End with code structure. Show the HTML and CSS. Not the full stylesheet, just the relevant pattern so someone can implement it.
Anatomy of a guidelines page
Overview
1-2 sentences. What it is, what problem it solves.
Examples in Context
Show the component in a real layout, not floating alone. Include content.
Variants and States
All types side by side. Default, hover, active, disabled for each.
Do's and Don'ts
Specific usage rules. When to use this variant over another.
Code Structure
HTML pattern + relevant CSS. Enough to implement, not the whole stylesheet.
3
Foundation Pages vs. Component Pages
~1 min
▶
You're writing two guidelines pages: one for a foundation (colors, typography, or spacing) and one for a component (buttons, cards, etc.).
Foundation pages are about rules and rationale. Why these colors? What's the type scale? How does the spacing system work? Show the tokens and explain the logic.
Component pages are about usage and behavior. When do I use this variant? What are the states? What are the responsive considerations?
Go look at how Material Design, Carbon, or Fluent UI structure their pages. You don't need to match their scale, but notice how every section answers a question.

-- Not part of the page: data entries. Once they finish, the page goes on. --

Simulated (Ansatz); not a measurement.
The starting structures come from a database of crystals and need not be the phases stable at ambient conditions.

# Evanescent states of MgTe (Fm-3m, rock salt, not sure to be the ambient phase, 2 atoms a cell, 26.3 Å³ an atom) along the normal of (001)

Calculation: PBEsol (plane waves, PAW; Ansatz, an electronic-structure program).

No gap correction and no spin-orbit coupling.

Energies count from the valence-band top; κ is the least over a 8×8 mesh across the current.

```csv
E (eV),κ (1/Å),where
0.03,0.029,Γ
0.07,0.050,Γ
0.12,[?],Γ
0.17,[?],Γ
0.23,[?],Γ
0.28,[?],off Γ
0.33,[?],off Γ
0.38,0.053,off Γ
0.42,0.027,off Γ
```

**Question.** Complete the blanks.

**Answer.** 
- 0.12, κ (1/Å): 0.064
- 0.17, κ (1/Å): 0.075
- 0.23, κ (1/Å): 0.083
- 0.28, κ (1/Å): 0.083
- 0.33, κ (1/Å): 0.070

Different pages, different goals
Foundation Page
Token values and their names
Rationale for choices (why this scale?)
Accessibility notes (contrast ratios)
CSS variable reference table
Rules for extending the system
Component Page
When and where to use it
All variants with visual examples
Interaction states (hover, focus, etc.)
Do's and don'ts with context
HTML/CSS implementation pattern
4
Responsive Mockups — Think About the Shift
~45 sec
▶
You're also designing mockups at 375px and 1440px this week. The point isn't just to make two versions of the same page.
Annotate what changes and why. Does the navigation collapse? Does a multi-column layout stack? Do card sizes change? Those annotations show you're thinking about the system, not just the screen.
Your design system components should be flexible enough to handle both. If they aren't, that's a signal to revisit your component structure.
Annotate the shift, not just the screens
375px
←→ Nav collapses to hamburger
←→ 3-col grid stacks to 1-col
←→ Cards go full-width
←→ Spacing scale adjusts
1440px
5
Close
~30 sec
▶
Your guidelines pages are going to become part of your final site. Put effort into them now and Week 7 gets a lot easier.
If you're stuck, start by opening Material Design's button page and ask yourself: what decisions did they document? Then do the same for yours.
Selling Your Design System
Your presentation isn't a class assignment recap. It's a pitch. You're convincing a head of design and engineering that your system is worth adopting.
1
Open — The Audience Matters
~30 sec
▶
Your presentation brief says you're pitching to a head of design and a head of engineering. That framing is intentional.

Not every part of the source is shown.